On the other hand, we have what Foucault called the “boomerang effect” of colonial practices: how experiments and techniques elaborated in the colonial frontiers are then re-imported in the metropolis. In our case, this translates in the implementation of military technology and strategies by police forces in the Global North.

For example, we’re witnessing the massive adoption of predictive policing tools and big data analytics by police agencies in the US and in Europe –  the rationale being that of optimising the allocation of resources through the definition of expectable crime “hot spots” where to concentrate policing. In contrast with the rush towards this technology, most studies that are emerging on the topic show that, not only the use of such tools does not actually result in any reduction of crime rate, but above all, it tends to reinforce existing biases in policing practices. This is easily explained as soon as one looks how such predictive tools work: put simply, what they do is to take existing police records to define primary ‘targets of interest’ and to run a kind of light version of pattern analysis that ‘reveals’ the social networks of previously arrested persons. Now, there is no need to further demonstrate the racial bias in the disproportionate number of arrests and incarcerations of people of colour in the US. This means that, under the disguise of a neutral, scientific, objective method of policing, predictive policing ends up regurgitating “insights” that are just as racially biased as the data they are fed with. Thereby, what could be still denounced yesterday as racism within police and judicial institutions is somehow laundered through technological fetishism, and re-emerges as objective, impartial, state-of-the-art security practices.
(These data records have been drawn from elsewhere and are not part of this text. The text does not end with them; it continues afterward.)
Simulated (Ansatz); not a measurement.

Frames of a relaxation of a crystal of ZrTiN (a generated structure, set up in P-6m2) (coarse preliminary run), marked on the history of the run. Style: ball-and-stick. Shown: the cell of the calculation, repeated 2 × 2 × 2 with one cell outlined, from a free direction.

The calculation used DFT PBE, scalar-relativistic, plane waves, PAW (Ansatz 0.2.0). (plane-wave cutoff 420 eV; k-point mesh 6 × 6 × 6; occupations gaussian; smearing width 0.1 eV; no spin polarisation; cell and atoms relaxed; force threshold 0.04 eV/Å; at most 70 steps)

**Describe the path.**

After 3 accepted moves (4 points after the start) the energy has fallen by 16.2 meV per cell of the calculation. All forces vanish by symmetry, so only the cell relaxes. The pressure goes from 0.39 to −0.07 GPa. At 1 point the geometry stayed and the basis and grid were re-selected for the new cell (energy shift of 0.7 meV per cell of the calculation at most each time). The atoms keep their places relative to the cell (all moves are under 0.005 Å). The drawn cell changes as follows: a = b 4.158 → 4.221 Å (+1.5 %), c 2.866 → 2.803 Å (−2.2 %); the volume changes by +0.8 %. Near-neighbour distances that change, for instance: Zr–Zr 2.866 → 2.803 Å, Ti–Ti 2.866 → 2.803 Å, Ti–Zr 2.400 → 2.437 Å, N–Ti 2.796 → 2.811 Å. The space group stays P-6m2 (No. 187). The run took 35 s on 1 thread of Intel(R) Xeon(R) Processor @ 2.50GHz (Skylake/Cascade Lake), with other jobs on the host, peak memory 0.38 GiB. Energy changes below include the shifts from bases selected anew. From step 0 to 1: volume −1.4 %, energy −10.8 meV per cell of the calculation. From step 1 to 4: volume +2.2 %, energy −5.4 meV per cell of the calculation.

Facial recognition is another technology that is being massively adopted and deployed by police forces around the world. And again, studies have shown that most facial recognition algorithms present a racial bias. For example: a new software equipping special surveillance cameras in Los Angeles can recognize individuals up to 600 feet away, and match them against a list of suspects. While this list, again, will contain a disproportionate amount of African Americans, a study has shown that the software performs ‘worse’ precisely on this demographic; as a consequence, African Americans are more likely to be mis-recognised by facial recognition systems, and as such to be investigated or even arrested for a crime they have not committed. Why did the software present a racial bias? A number of possible factors: training dataset used to develop the algorithm containing a disproportionate amount of faces from a given ethnic group; programming focus on facial features that may be more easily recognised in a given ethnic group; referencing of previous scientific papers around facial recognition that also contained a racial bias, etc… What is perhaps most frightening is the fact that such technology does not need to undergo public scrutiny before being deployed. For that reason, until such time that an independent critical study is undertaken, such algorithmic racial biases can remain hidden within the black box of technology.

Finally, it is important to mention that the penetration of big data analytics within society, and the kind of policing practices this technology lends itself to, is far from limited to police forces in the strict sense. For example, a series of studies have warned against a re-emergence of “red-lining” in the digital age, whereby complex data analytics are used by companies to assess a customer’s worthiness and risk, and to offer ‘targeted’ services at indexed prices, or to deny such services – as well as “reverse redlining”, with specialised data brokers splitting a market of potential customers into micro-categories that are proxies for race and class, and marketers using this data to target the most vulnerable ones with exploitative financial products. This is just one example among many.

_

So to go back to the broader problem of racial bias and new technologies:  in the examples that I briefly brushed over here, it may seem that we don’t really have “racism without racist subjects”; rather the problem would be that racial biases and ingrained forms of structural racism influence the production and functioning of increasingly widespread profiling technology; and, what is more, once embedded within increasingly incomprehensible software and algorithmic networks, such racial biases – which still originate in human subjects – may be widely diffused and amplified by technology, at the same time as they are made invisible, imperceptible.

This, in itself, seems to me to constitute an important field of questions to be addressed by critical race scholars and computer scientists – hopefully together, through new forms of collaboration. Activism around “opening the black box” of widely used technologies, or calling to “make algorithms accountable”, may prove increasingly relevant as we move forward into an hyper-mediated condition of algorithmic governance.

But could it be – and I will end on this speculative, and still too abstract point – that contemporary technology isn’t just a new vector for the silent spread of racisms; could it be, instead, that digital technology carries some uncanny structural affinities with racism? “The binary logic of racism [(us/them)] resembles the [binary logic of the digital (one/zero)] in that it copes with difference, exception, and indeterminacy by reducing such remainders to the nearest whole, or identity”. So perhaps it is legitimate to ask: to what degree could the pervasive use of digital technology as a collective infrastructure of perception and communication, thought and action in the world, inconspicuously also support the proliferation of racisms, and other binary conceptions of the political today?